Cementing South Australia’s green future

Hallett Group
Image: Hallett Group

Hallett Group’s Green Cement Transformation Project is ramping up to be a revolutionary low-carbon initiative.

After more than a decade of development, investment, and persistence, Hallett Group is approaching a turning point that could redefine how cementitious materials are sourced, processed, and supplied in South Australia.

At the centre of it all is the company’s Green Cement Transformation Project, which relies on a cement distribution terminal at Port Adelaide and a complementary processing operation at Port Augusta. Together, the two facilities deliver low-carbon cementitious materials at scale while strengthening local supply chains and reducing reliance on imported products.

For Hallett Group chief executive officer Kane Salisbury, the project represents far more than a single infrastructure investment. Salisbury said it is the outcome of a long-term, strategic decision to secure supply independence, lower carbon intensity, and future-proof the state’s construction materials sector in an increasingly constrained global market.

“This has been more than a decade of gestation to get where we are today,” Salisbury said. “But we’ve now got a project that delivers security of supply, environmental benefits, and commercial sustainability all at the same time.”
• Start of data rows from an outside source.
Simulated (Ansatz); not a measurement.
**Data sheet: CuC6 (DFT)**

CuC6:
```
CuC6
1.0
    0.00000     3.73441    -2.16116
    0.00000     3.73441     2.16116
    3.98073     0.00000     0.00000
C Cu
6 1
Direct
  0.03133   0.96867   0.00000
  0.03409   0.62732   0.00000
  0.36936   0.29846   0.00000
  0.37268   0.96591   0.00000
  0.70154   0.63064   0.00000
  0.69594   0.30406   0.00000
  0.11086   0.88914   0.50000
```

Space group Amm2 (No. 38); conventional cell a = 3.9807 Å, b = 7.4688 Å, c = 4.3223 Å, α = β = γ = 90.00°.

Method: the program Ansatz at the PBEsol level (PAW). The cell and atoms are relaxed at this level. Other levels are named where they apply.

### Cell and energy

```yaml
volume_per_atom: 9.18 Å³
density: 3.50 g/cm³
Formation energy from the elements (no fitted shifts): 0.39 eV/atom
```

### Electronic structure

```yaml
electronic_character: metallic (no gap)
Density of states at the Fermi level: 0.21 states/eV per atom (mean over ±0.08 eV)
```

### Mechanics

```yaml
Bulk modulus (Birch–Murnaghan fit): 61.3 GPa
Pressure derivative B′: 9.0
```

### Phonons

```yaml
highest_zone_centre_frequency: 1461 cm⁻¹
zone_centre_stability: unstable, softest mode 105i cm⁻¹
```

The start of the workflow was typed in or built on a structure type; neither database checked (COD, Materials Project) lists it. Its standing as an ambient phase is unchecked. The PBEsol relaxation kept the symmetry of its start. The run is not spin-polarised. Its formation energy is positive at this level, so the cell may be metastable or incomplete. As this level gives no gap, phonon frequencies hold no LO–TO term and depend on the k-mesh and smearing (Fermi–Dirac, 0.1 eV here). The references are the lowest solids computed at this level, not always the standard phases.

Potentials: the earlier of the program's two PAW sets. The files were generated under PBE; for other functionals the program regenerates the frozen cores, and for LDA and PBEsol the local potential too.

The Green Cement Transformation Project can be traced back to 2016, when South Australia’s last coal-fired power station shut down, removing the state’s only local source of fly ash. With the close of the Northern Power Station at Port Augusta, South Australia transitioned from a locally supplied market to one entirely dependent on imported supplementary cementitious materials (SCMs).

“When the power station closed, South Australia became a 100 per cent import market for supplementary cementitious materials,” Salisbury said. “That changed the risk profile of the entire industry overnight.”

Salisbury said that at the time, global demand for SCMs such as fly ash and slag was increasing as governments and construction companies sought to reduce the embodied carbon of concrete.

“If these materials were easy to process, they would have already been done. None of them are straightforward,” Salisbury said.

Hallett Group began investigating whether South Australia’s own industrial by-products could be transformed into viable, high-performing SCM. The challenge lay in those materials.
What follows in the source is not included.